By Dr. Alexander Elder and Kerry Lovvorn
Many of us are worried about the coming earnings season. There is a concern that the economy may be about to slip off into another recession or has already slid into it. Let's take a look at a stock that is likely to provide useful clues.
That stock is Caterpillar (NYS:CAT) , and this CAT is on a slippery slope.
CAT has a decades-long pattern of topping out prior to the general market. It topped out prior to the recession of 2008/2009 and the financial crisis. It topped out prior to the mild recessions of 1994 and 1991. It also topped out prior to the tech bubble burst and the recession of 2001.
CAT is the world's biggest maker of construction and mining equipment, and it thrives in a robust economy. When the economy starts getting a cold, this CAT gets visibly sick, making it a good leading indicator.
This monthly chart shows the topping process that lead up to the 2007/2008 top and a recession that followed.
Near the right edge we can see that CAT has formed a double top and is testing its support levels between $80 and $85. This was the level of the highs during the 2007/2008 top. The topping pattern in 2007/2008 had a bearish divergence pattern in place as well as the current double top.
This weekly chart shows a resistance zone near the $100 level. A set of lower lows is identified by letters LL near the right edge.

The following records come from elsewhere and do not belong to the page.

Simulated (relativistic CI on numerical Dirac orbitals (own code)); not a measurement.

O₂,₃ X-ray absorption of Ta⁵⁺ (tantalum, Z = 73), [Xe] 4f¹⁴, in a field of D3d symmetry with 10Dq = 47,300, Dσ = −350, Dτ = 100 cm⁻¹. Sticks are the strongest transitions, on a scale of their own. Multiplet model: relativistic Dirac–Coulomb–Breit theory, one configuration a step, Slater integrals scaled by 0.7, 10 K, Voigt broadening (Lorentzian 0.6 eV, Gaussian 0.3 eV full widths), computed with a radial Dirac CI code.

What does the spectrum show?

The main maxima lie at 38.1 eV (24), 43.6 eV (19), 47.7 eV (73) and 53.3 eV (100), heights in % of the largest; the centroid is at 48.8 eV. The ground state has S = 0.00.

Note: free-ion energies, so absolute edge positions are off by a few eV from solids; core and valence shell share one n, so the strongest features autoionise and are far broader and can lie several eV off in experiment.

CAT recently broke below the $100 zone and formed a lower low. Unless it recovers above $100, the probability is high that CAT will test its 2011 lows, indicating further weakness in the economy. If CAT cannot hold above its $80 to $85 support area, its downtrend will confirm overall market weakness and signal a further slowing in the economy.
To avoid a bearish sign, the daily chart of CAT will need to change its trend from down to up and this will not occur unless CAT can move back above $90. If CAT continues to trade below $90, it'll confirm the downtrends in its weekly and daily timeframes.
This CAT is on a ledge and needs to find a solid footing soon; if it fails, it'll be a poor sign for the economy.